A move to a Pension ISA would also create a fiscal deficit of over £5bn a year for future generations, according to Pensions Policy Institute research commissioned by the ABI. This is based on an upfront Government contribution of 30% and relates to pension tax revenue alone.
Taking into account the wider economic impacts and the effects that would have on tax receipts, the fiscal deficit would be even bigger – over £12bn a year within 20 years (based on NIESR estimate of a 1.9% reduction in tax receipts from switching from the current system to taxing contributions upfront).

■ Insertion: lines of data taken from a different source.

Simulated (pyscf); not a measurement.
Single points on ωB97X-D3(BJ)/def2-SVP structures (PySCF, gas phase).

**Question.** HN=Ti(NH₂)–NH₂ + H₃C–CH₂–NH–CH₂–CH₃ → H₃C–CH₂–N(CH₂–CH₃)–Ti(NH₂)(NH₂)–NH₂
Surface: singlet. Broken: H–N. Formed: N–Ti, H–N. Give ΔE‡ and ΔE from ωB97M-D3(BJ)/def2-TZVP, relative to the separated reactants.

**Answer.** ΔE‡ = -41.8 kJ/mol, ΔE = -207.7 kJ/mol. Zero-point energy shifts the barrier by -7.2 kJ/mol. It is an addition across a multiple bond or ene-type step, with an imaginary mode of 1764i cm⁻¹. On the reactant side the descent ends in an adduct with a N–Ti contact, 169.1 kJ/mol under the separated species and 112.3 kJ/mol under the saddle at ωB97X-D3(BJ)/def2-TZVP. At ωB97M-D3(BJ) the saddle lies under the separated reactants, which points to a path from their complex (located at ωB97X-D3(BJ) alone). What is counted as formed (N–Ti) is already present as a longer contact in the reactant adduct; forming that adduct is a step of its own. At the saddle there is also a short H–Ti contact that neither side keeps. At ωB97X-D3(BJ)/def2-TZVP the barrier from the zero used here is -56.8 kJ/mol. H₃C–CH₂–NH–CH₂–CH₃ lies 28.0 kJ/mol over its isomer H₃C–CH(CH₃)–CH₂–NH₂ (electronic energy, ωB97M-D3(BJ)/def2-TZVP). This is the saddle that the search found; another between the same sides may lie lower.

Yvonne Braun, Director of Long Term Savings at the ABI said: “The Pension ISA would hit today’s savers and could create a fiscal time bomb for future generations. Many savers would be worse off and it would also damage the economy more widely because of its impact on saving and investment. It’s superficially attractive because of the savings it can deliver in the short term - but as the IFS have said, this is no more than a ‘temporary windfall’.
“We do favour reform but a Savers’ Bonus will benefit 4 out of 5 workers without the wider impacts on the economy, wages and savings.”
The ABI is proposing an alternative radical reform, a ‘Savers’ Bonus’, or flat rate of pension tax relief. This would produce a simpler, fairer and more sustainable system for pension savings, and would encourage people to save more for retirement.